ACT calls for further Digital Services legislation
July 5, 2022
By Colin Mann
Europe’s TV and VoD providers, represented by trade body the Association of Commercial Television and Video on Demand Services in Europe (ACT), have welcomed the adoption of the Digital Services Act package, but suggest that strong enforcement and complementary legislation are needed to deliver on digital promises.
They say that both the Digital Services Act (DSA) and the Digital Markets Act (DMA) should shape the European online environment and deliver contestability, trust and accountability to the benefit of European citizens and businesses. “Whilst the intentions of the European legislator is clear, these two legislative instruments set the stage for a better regulated online environment, they cannot be the full and definitive answer to all issues online,” they assert.
According to the ACT, the Digital Markets Act can become a real solution for genuine business problems posed by a handful of gatekeepers. As sole enforcers of the DMA, the European Commission should ensure that only genuine gatekeepers will be designated as such and that the latter effectively comply with the obligations foreseen in the regulation without undue delay. “We rely on the European Commission to ensure timely application and remain at its disposal for any information they may need during the enforcement phase,” confirms the ACT.
They suggest the adopted Digital Services Act is vastly better than the initial proposal, notably as regards harmonisation for notice and action processes, the scope of trusted flaggers and ensuring that online intermediaries – including very large online platforms and very large search engines – take responsibility for harmful and/or illegal content they host. Similarly, algorithmic transparency and the right to compensation can incentivise intermediaries to respect their due diligence obligations if properly enforced. “However, some notable gaps remain such as developing better Know Your Business Customer rules for online platforms providing digital services as well as strong subsidiarity provisions which give intermediaries the opportunity to escape their obligations,” they add.

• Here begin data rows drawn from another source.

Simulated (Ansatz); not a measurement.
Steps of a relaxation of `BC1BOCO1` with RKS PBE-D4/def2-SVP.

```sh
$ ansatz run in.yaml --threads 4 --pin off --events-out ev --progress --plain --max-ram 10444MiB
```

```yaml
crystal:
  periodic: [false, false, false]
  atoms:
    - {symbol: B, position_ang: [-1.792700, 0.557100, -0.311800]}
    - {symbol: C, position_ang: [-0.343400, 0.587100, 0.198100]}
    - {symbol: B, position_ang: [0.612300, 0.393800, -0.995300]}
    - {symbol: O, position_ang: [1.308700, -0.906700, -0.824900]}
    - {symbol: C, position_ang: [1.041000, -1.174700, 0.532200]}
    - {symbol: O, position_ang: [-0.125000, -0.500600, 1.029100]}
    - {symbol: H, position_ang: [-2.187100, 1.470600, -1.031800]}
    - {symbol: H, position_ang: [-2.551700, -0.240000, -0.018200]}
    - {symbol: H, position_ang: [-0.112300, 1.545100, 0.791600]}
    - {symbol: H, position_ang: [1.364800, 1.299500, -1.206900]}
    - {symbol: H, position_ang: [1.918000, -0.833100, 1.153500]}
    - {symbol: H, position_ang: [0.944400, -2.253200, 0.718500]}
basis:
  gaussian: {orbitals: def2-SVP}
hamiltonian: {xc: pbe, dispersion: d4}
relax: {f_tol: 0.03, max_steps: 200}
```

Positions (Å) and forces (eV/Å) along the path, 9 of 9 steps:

“We remain faithful that the European Commission will take the next natural step towards protecting European content, by proposing legal instrument that addresses the stringent issue of piracy of live content and which builds on existing concepts of the DSA. Only through a legislative proposal that ensures immediate take down of time sensitive content can we truly say that ‘What is illegal online, is illegal offline’,” they declare.
“The adoption of the Digital Services Package is the beginning of the end for impunity in the digital sphere,” says Grégoire Polad, ACT Director General. “It is however only the end of the beginning of a new wave of regulation to ensure big tech complies with the rules all other economic actors have always been subject to. We look forward to a host of new proposals to effectively curtail the abuses taking place in the digital sphere, notably the piracy of live content and the spread and ongoing monetisation of disinformation. The job ahead is still massive in terms of enforcement and complementary legislation.”